The kids all dutifully rubbed the back of their hands. I was slack jawed staring at the kids, 8 and 9 year-olds mind you, preparing myself for her next imparting of wisdom.  "So say it with me boys and girls ... it takes a brain, the size of the animal, to tan the skin."  This phrase was said three times, accompanied with hand gestures I can only imagine from the book of American Sign Carnage Language.  "How big is the brain of a mouse?" (Drapes herself with a mouse fur.) "How big is the brain of a buffalo?!" (Points out the buffalo skin draping the stairs.)  "To get the skin soft the pioneers would take the brain of the animal, grind it in a bowl (she makes grinding motion), and rub it into the skin of the animal.  This was the women's job (of course it was, man kills, you retrieve, remove the fur, now women are grinding the brains into the skin, of course) to do.  But the brains were very stinky (uh, now we're using a third grade word, stinky?) so they would grind them into the skin, fold up the skin, and bury it in the dirt so it would stop smelling." 

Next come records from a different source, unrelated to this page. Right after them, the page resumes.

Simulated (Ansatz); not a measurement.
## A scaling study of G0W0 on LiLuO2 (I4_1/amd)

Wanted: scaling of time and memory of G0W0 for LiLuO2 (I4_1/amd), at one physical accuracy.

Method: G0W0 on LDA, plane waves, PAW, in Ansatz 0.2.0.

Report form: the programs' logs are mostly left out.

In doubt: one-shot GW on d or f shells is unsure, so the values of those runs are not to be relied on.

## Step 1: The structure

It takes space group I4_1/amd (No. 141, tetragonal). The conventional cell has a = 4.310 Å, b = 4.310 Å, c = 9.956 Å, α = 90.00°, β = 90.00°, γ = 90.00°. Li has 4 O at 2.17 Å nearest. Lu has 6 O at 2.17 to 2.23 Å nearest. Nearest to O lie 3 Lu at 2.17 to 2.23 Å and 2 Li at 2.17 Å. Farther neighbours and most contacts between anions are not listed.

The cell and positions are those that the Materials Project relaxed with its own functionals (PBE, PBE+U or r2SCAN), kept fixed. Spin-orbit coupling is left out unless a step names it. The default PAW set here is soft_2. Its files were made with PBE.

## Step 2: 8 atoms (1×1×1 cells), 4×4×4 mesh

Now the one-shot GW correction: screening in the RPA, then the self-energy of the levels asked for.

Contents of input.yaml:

Let's review.  Man kills animal and comes back to the homestead.  "Woman, I killed an animal, it's 40 paces out, go get it."  Woman, "okay."  Women then skins it, cleans it, de-furs it, grinds it's brains, rubs it's brains into it, buries it in the dirt.  You with me?  You puking yet?  You a vegan yet?  I'm considering complete veganism at this point.  I looked at the mom next to me and she whispered, "I could have gone my whole life and not known this."  I whispered back, "just get through it, this can't be much longer."  PWMP then detailed out the "final" process. 

After a YEAR, not a typo, a YEAR, remove the nasty smelly mess from the ground.  Clean it.  Is it cloth yet?  Nope.  It's at this point it's still "not flexible".  PWMP explained to the kids the skin had to be "worked" to become pliable.  If they were Eskimos, she explained, the women Eskimos would then put this filthy mess in their mouth and chew it into submission and pliability thus explaining the national geographic photos of elderly Eskimo women with nubby stubs where teeth had been.  All that skin chewing takes a toll on the teeth.  Sick.

BUT, the pioneers were a sophisticated crew (I am now thinking about my leather couch at home and picturing a bunch of Eskimo women chewing into it and rethinking my whole sofa purchase) and they found a way to sharpen a tree stub, wash, dry, wash, dry, rub into the tree stump, rinse, repeat, repeat, repeat, repeat ... and wala.  PWMP then grabs the finished "soft" skin from her clothesline of carnage, caresses her cheek with it, holds it up and declares, "this will make a nice pair of pants!"  AUGH!!!!!!

PWMP then explained what skin was formerly attached to which "native Utah" animals from her clothesline of carnage.  We then played a resounding game of "name that animal skin" (ugh, can this be over now?).  She let the kids touch the skins, she draped herself a few more times with each skin, then pulled out the finale ... the wolf.

"Boys and girls, do you know what this is?"  There were a few guesses until one of them hollered "a WOLF!"  "That's right boys and girls, a wolf.  Do you know wolves would follow the pioneers closely as they were coming across the plains to Utah (wait for it ...) because if you were sick, elderly, or unable to keep up with the wagon party the wolves, who travel in packs, would eat you.  They also would stay close to the wagon parties because many people died on the trek west and when the pioneers would bury the bodies the wolves would wait for them to leave and unbury the body and eat it."  I sat there in utter horror staring around the room surrounded by third graders.  Was she kidding me?  Are you kidding me PWMP?  The mom next to me was now questionably toying with the idea of a weekender trip to the local psych ward to ward off what we had just heard.  The kids ... they didn't skip a beat as she passed old Wolfy skin around and let them all caress the former relative of a bygone past that most likely ate or disturbed their ancestry.  Sick.

I tried to fill my brain with other things.  Soon it was crowded back with the old Abraham Lincoln question, the 19th wife, the craptastic bird sheds holding 17 people, wackacorn, it was all to much.  Fortunately the day was almost complete.  The kids had a great time, whiner continued and I gave her a hearty, "stop it, women have the babies, be a girl" before escorting her and my 5 other little charges onto the bus.  I left "This is the Place" confused, perhaps traumatized, definitely considering a vegan existence free of corn in any form.  I'm sticking to Mickey Mouse for future park visits of any kind.